Recently, my daughter’s high school choir and orchestra put on a concert. It was a lovely event with many talented performers. The audience was also fantastic; holding applause until the conductor indicated movements were finished, and no talking or cell phones going off.
There was one thing that left me wondering what the proper etiquette was, though. The first and second pieces the choir sang had the performers spread out through the entire auditorium, in the aisles and along the sides. Their second piece was “The Star-Spangled Banner”. Ordinarily, one would stand for this, but since the choir were standing throughout the house, if the entire audience stood no one would have been able to see any performers not directly in front of them. Several people in the back of the house did stand, but the rest of us remained seated.
There was no flag displayed in the auditorium, so I’m not sure if it’s covered by the Flag Code or not. I don’t have particularly strong feelings about the National Anthem, but I am curious whether it’s polite to remain seated in a situation like that. Is it more impolite to remain seated than to block the view of anyone not taller than oneself? 1031-13
An interesting question! There is not only US flag and national anthem etiquette but how to respond to hearing the national anthem is a matter of US Legal Code. According to 36 USC § 301 – National anthem…
(a) Designation.— The composition consisting of the words and music known as the Star-Spangled Banner is the national anthem.
(b) Conducting during playing. — During a rendition of the national anthem—
(1) when the flag is displayed—
(A) individuals in uniform should give the military salute at the first note of the anthem and maintain that position until the last note;
(B) members of the Armed Forces and veterans who are present but not in uniform may render the military salute in the manner provided for individuals in uniform; and
(C) all other persons present should face the flag and stand at attention with their right hand over the heart, and men not in uniform, if applicable, should remove their headdress with their right hand and hold it at the left shoulder, the hand being over the heart; and
(2) when the flag is not displayed, all present should face toward the music and act in the same manner they would if the flag were displayed.
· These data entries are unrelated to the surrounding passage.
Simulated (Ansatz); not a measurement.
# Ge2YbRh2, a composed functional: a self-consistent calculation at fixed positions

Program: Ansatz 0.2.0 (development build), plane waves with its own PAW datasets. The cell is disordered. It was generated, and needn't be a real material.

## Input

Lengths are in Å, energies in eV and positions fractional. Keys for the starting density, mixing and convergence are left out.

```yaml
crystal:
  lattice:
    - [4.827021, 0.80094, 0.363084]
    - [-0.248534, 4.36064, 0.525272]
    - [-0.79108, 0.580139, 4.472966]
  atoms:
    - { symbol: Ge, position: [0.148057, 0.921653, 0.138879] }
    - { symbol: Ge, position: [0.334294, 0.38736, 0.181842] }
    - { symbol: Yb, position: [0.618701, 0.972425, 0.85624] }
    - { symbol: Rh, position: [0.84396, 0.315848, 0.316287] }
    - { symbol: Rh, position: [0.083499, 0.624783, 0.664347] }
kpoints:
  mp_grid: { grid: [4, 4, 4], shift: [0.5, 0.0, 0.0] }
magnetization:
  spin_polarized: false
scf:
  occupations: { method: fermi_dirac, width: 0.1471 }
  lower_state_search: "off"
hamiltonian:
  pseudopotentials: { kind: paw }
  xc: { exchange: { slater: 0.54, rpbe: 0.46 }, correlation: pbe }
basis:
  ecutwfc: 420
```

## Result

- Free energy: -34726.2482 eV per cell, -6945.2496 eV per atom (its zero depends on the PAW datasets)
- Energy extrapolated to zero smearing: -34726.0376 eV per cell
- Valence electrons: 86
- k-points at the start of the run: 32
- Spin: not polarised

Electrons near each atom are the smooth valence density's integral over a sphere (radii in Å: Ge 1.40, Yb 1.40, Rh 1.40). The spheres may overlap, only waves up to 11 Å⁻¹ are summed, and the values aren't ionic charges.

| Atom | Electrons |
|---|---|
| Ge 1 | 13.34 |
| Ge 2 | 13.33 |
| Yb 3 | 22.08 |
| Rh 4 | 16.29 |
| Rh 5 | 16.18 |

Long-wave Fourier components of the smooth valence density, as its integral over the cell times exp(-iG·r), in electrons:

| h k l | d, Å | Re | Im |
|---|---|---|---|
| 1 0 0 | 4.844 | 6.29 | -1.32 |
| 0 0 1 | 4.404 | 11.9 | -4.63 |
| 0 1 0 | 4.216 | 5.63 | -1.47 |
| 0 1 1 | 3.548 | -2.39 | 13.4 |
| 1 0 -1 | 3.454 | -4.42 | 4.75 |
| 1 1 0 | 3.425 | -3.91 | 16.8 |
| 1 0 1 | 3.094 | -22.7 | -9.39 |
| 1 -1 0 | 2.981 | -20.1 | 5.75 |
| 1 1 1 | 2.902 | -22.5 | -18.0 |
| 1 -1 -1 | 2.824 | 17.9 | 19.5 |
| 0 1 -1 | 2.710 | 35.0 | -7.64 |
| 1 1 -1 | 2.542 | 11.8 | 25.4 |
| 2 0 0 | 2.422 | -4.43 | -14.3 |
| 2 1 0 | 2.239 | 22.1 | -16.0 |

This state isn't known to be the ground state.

It seems to me that the error in etiquette lies with the orchestra/choir director who did not research national anthem etiquette and protocol beforehand and choreographed it in such a way as to make it quite awkward for individuals to choose to stand during the playing and singing of the anthem as their conscience dictated. People were placed in an awkward choice of either obstructing the performance or honoring a commitment to respect the national anthem. This was a particularly difficult choice to put on veterans and military people in attendance as they are honor bound to behave in a prescribed manner upon hearing the playing of the national anthem. Had this performance occurred at a military base, one would presume that the entire audience would have stood up at attention at the first notes of the anthem thus making it quite obvious to the performers and director that perhaps performing it in this manner was not the best way.
Bottom line: People have the hard fought freedom to choose to not stand during the anthem but there should be no barriers, physical or socially, to people choosing to stand.